Look at the top vector. Its L_z = 2\hbar is the largest projection allowed,
yet the vector's true length is \sqrt{6}\,\hbar \approx 2.449\hbar — so even
at maximum tilt it leans over, never standing bolt upright along the axis. If it could align
perfectly with z, then L_x = L_y = 0 exactly and
we would know all three components — which the commutation relations forbid. The cone is the geometry
of that prohibition.
Spin: an angular momentum with no moving parts
Everything so far came from an electron moving around a nucleus. But experiments in the 1920s
forced a second kind of angular momentum onto the stage — one the electron carries intrinsically,
even when it is not orbiting anything at all. It is called spin, written
\vec{S}, and it obeys the same algebra as orbital angular momentum but with
one shocking twist: its quantum number is a half-integer.
For an electron the spin quantum number is s = \tfrac{1}{2}. Feed that into
the very same formulae:
|\vec{S}| = \sqrt{s(s+1)}\,\hbar = \sqrt{\tfrac{1}{2}\cdot\tfrac{3}{2}}\,\hbar = \frac{\sqrt{3}}{2}\,\hbar, \qquad S_z = m_s\,\hbar, \quad m_s = \pm\tfrac{1}{2}.
The number of orientations is 2s + 1 = 2: just two states, universally
nicknamed spin up (S_z = +\tfrac{1}{2}\hbar) and
spin down (S_z = -\tfrac{1}{2}\hbar). That factor of two
is the hidden doubling behind the periodic table: each spatial orbital holds two electrons,
one of each spin, which is the content of the Pauli exclusion principle. Halve the
spin, and the neat "two, eight, eight" pattern of the elements dissolves.

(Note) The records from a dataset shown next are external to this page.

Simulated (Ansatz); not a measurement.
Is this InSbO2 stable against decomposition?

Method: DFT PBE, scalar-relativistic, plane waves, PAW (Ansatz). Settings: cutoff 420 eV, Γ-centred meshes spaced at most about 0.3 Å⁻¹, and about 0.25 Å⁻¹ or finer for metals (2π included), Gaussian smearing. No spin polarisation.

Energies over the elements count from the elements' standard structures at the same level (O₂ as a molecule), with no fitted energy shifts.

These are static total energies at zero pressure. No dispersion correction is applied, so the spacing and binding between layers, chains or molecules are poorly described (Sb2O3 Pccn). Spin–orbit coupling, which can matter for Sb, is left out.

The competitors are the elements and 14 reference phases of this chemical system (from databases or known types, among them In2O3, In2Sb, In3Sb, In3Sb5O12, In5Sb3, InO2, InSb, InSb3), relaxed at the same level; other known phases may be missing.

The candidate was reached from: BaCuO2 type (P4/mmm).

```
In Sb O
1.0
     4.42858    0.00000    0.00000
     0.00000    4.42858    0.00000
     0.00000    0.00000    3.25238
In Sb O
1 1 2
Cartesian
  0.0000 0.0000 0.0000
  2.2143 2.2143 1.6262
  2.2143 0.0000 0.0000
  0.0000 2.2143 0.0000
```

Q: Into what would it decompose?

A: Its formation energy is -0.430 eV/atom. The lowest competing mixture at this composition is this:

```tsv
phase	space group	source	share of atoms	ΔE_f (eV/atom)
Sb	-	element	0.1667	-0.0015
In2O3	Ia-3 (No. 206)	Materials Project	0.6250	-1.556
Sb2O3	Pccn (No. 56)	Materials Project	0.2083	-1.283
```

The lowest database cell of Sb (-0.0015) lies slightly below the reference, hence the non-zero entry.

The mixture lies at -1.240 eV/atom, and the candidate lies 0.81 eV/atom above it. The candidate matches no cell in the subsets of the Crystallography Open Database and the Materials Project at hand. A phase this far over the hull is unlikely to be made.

Spin is a genuine angular momentum: it contributes to the total, it responds to magnetic fields, it is
conserved. What it is not is a little ball physically rotating — that picture, tempting as it
is, breaks under the slightest scrutiny (see the "Watch out!" box below). Spin is a fundamentally
quantum property with no classical machine behind it.
The Stern–Gerlach experiment: seeing space quantisation with your own eyes
In 1922 Otto Stern and Walther Gerlach sent a beam of silver atoms through a strong,
inhomogeneous magnetic field — a field that is stronger at one pole than the other,
so that a tiny atomic magnet feels not just a twist but a net force, deflected up or down in
proportion to its magnetic moment's z-component. Then they caught the atoms
on a plate and looked at where they landed.
Classical physics is unambiguous about what should happen. The atomic magnets leave the oven pointing
every which way, so their z-components should form a continuous
spread from fully up to fully down. The beam should smear out into a single continuous vertical band —
a blur. That is not what appears on the plate.
Instead the beam splits into two sharp, separate spots — one deflected up, one down,
and a conspicuous gap in the middle where classical physics predicted the most atoms of all.
The magnetic moment's z-component takes only two values. A silver atom's
angular momentum comes entirely from a single unpaired outer electron, and that electron has spin
s = \tfrac{1}{2}, with exactly 2s + 1 = 2 allowed
orientations. The two spots are spin up and spin down, made visible. It is the most direct
demonstration of space quantisation ever devised — and the reveal below traces a beam being sorted
into its two quantum outcomes.
Worked examples
Example 1 — counting orientations. A d-electron has
l = 2. How many distinct orientations (values of
m) does its orbital angular momentum have, and what is its magnitude? The
number of orientations is
2l + 1 = 2(2) + 1 = 5,
namely m = -2, -1, 0, 1, 2. The magnitude is
|\vec{L}| = \sqrt{l(l+1)}\,\hbar = \sqrt{2\cdot 3}\,\hbar = \sqrt{6}\,\hbar \approx 2.449\,\hbar.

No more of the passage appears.